Monday, 13 January 2014

The Night Won't Talk.

The underrated Hy Hazell on the left.

This whodunit murder mystery is reputed to be one of Corsair Pictures finest B-movies. When a beautiful young artists model Stella Smith is found strangled in her bed, Scotland Yard find themselves with three suspects. Firstly there's her ex-husband Martin Soames played by the sinister Elwyn Brook-Jones, secondly we have a sexually disturbed artist (Ballard Berkeley) and finally her violent new boyfriend Clayton Hawkes (character actor John Bailey) who because of service in WW2 is prone to blackouts. The only way that Scotland Yard is going to catch the killer is to set a trap with the help of Theodore Castle played by Hy Hazell an actress that was almost never asked to extend her obvious acting talent beyond some quite mediocre parts (see also Yellow Balloon 1953).

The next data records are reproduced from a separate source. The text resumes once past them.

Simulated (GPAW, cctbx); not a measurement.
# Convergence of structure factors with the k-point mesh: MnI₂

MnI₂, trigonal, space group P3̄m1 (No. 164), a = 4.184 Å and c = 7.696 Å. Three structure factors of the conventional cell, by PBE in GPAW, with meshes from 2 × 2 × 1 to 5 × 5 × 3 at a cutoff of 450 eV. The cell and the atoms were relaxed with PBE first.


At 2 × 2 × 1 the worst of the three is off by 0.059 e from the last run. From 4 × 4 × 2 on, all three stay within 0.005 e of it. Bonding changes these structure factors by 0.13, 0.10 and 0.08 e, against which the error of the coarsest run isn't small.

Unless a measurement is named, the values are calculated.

John Bailey plays the murder suspect Clayton Hawkes.
Based on an original story by Roger Burford and adapted for the screen by Corsair Pictures in house screenwriter Brock Williams The Night Won't Talk (1952) was directed by Daniel Birt who was best known for his very first feature film The Three Weird Sisters made in 1948. He was originally a respected editor in pre WW2 British films before he became a documentary maker for Sydney Box's Verity Films prior to making feature films. Reverting to B-movies before his early death in 1955 at the age of 48. The DOP was Brendon Stafford who had a busy if not an especially distinguished career spending most of his post war livelihood shooting B-movie’s and TV series including Danger Man and The Prisoner. Gilbert Vinter composed music for the film.

Filmed at the Viking Studio 1-5 St Mary Abbots Place Kensington London and on location in and around Kensington and Chelsea its certainly a film of its time with lines like 'the girl asked for it' when the police are discussing the murder of Stella Smith and the modelling work she was involved in, not politely correct by today's standards that's for sure! But harmless pulp fiction all the same with a typical woman scorned narrative.